How St. Louisans are speaking out against hate


Bill Motchan, Special to the Jewish Light

A menorah lighting on Dec. 2 celebrated both the fourth night of Hanukkah and called attention to the presence of antisemitism. The St. Louis Jewish community brought together faith leaders and state elected officials to speak out against hate during “Shine A Light on Antisemitism” at the Jewish Federation.

The threat of hate and violence is especially significant among Jews, said Maharat Rori Picker Neiss, executive director of the Jewish Community Relations Council of St. Louis during her opening remarks.

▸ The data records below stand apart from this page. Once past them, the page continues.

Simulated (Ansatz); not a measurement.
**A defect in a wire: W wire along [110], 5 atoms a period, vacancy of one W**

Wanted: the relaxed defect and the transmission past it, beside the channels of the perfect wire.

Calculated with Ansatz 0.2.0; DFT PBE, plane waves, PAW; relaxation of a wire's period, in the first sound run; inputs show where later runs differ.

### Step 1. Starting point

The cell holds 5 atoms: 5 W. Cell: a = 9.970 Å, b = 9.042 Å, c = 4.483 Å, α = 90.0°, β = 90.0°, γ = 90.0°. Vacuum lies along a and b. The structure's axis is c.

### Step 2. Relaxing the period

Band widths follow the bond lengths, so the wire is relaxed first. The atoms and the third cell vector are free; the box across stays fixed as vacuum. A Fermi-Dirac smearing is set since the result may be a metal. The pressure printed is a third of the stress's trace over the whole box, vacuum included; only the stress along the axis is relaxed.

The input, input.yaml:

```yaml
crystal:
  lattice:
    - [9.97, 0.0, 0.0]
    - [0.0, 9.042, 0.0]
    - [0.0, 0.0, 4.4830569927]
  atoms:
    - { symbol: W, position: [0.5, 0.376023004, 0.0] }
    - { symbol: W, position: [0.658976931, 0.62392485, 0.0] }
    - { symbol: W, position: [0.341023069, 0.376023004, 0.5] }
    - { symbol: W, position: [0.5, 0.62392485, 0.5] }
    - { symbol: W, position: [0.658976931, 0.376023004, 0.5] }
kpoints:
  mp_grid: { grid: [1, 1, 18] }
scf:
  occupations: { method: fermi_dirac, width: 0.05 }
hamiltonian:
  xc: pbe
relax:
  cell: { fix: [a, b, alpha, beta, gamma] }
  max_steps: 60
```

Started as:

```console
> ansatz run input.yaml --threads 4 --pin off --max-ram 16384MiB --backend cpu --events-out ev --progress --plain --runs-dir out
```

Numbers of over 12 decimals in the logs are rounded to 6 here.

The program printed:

“Our community is scared,” Neiss said. “According to the FBI, 57.5% of religiously motivated hate crimes were against the Jewish community and Jews comprise just 2% of the U.S. population. One in three Jewish students on college campus have experienced antisemitism in the past year.”

Attention to Jewishness

Three representatives of the JCRC Student to Student program spoke to the audience about their own experiences, including Micah Frank, who said he did not wear a kippah because he doesn’t want to call attention to his Jewishness and make himself a potential target.

“When I visited Israel most people were wearing a Star of David and a kippah, and for two weeks I wore a kippah and I felt comfortable, but then I came back to America and I didn’t feel comfortable wearing a kippah unless I was in synagogue,” Frank said.

Reverend Rodrick Burton, the pastor of New Northside Missionary Baptist Church, told the audience that “We must be very careful and intentional to educate our community because absent of the knowledge of that history, many of our younger generations are falling under the influence of new friends who malign and divide with antisemitic talk and hate.”

Federation Board Chair Greg Yawitz said the event was important to call attention to not just antisemitism but also bias.

“It’s important that we have this program to show not only the challenges we have in the Jewish community with antisemitism but also to show that we have partners in the community in the fight and all across the state to help us fight bias and hate. It’s important to talk about it and shine a light on it.”